Sunday, August 23, 2015

Mix of Aug 2007, Aug 2011, and Oct 2014

This market has entered an altered state.  A higher volatility period that likely plays out in one of 3 different ways.  This is based on past history, market conditions, sentiment, and market positioning.

1. The August 2007 scenario where you are in the heart of the topping phase of a long bull market, with weakening credit conditions, overvaluation, and a potential bear catalyst for a big drop.  Even in the worst of the 3 likely scenarios, you get a market that makes a flush out bottom, and rallies over the next 2 months towards the previous all time highs.  The current market is definitely much more bullish than August 2007, even if you can state without much doubt that the market is more overvalued now than back then.  But market positioning is more conservative now among fast money fund managers and there are much larger corporate buybacks now with fewer secondaries and IPOs.

The current market is definitely not like 2007, or even anything similar to 1998, which many seem to point out on CNBC.  In 1998 you had immense enthusiasm among the general public for stocks, with massive inflows into mutual funds at the time, not outflows as you have now.  Also with stock buybacks a much smaller part of the demand picture than it is in 2015.

2.  The August 2011 scenario when you have a financial panic.  It was building for several months, and it exploded into a final panic over European sovereign credit.  August 2011 was much scarier than August 2007, just by the magnitude of the drop, and the persistence of the weakness which lasted for a few months.  You didn't make the final bottom until October, and the coast wasn't clear until January.

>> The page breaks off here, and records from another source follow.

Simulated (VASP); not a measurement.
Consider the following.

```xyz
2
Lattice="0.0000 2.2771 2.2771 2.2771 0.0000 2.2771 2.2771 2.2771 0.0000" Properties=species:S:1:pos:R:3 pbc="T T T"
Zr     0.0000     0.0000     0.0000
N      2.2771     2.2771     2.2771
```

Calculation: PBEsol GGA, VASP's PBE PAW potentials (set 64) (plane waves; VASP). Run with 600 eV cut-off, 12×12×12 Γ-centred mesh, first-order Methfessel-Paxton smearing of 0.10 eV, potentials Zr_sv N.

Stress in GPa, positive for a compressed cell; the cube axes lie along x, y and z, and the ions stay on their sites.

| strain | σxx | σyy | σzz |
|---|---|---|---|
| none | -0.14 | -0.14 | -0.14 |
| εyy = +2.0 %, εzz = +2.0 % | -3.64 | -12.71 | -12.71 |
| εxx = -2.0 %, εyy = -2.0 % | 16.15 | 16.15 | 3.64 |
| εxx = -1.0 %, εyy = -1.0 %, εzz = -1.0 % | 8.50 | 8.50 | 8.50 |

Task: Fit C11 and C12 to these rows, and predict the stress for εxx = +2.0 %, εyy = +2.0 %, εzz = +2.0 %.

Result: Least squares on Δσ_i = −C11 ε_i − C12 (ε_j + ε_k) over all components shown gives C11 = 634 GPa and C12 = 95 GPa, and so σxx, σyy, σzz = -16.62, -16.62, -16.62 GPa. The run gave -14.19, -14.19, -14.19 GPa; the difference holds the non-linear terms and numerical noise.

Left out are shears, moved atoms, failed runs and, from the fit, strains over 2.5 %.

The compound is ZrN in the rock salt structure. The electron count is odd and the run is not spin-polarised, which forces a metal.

This is the least like the current market situation from a fundamental standpoint.  In 2011, you didn't have the corporate buyback train at full steam, the market wasn't overvalued, but there was a risk of a financial crisis if the ECB didn't bring out the LTROs, and Europe is a much bigger part of the global financial system than China.   This is the short term worst case scenario, but the long term best case scenario.

3.  The October 2014 scenario where the market just got too bullish and complacent over the endless uptrend, you had a meaningless Ebola scare, and oil prices started its big drop.  This is the most bullish short term scenario but not bullish for the long term as the market is still overvalued and you never truly flush out the hard core bulls.  Since the cause of the drop is not fundamentally driven (oil was still around $80 in October 2014), but fear driven (Ebola), you a V bottom and the selloff ends as quickly as it starts.

Based on the amount of time (over 6 months) you spent building overhead resistance at higher levels (SPX 2040 to 2120), and the fact that you are now 80 points below those levels, the technical damage is much greater than October 2014, a bit greater than August 2007, but less than August 2011.

China is a convenient excuse for the selling, but the US stock market historically only enters a bear market when the US economy enters a recession (1981-1982, 1990, 2001, 2008), not when a foreign economy enters a recession (1997-1998, 2011).

Three scenarios is a small sample size, but it does give you a general guideline into how to trade the next couple of months.  I expect a flush out low this week that forms the initial bottom, upon which we should rally back up about 80-100 points over the next few weeks into the Fed meeting in September, where they will likely be more dovish than the market expects.  That should form a short term top, which will lead to renewed selling as investors fearing October and a shutdown of the corporate buyback window gives us a retest of the August low.  After that retest, I expect the market to bottom and rally into year end.  While the market is overvalued, the drivers for a continued rise are still there:  massive corporate buybacks, hedge funds still underweight US equity exposure, and a Fed that will be extremely slow in raising rates.

4 comments:

shzhning said...

first time to witness limit down for ES

Market Owl said...

Last time I remember was in October 2008, around 850. This is looking like August 2011. Way more damage done than either Aug 2007 or Oct 2014.

Anonymous said...

If fed doesn't hike rates, what do you think are chances we get back to/exceed old highs?

Market Owl said...

It doesn't matter. No one expects the Fed to raise rates now and the market is still getting killed. Bond traders are not dumb. They have been pricing in a much lower probability of a rate hike than the pundits all year long.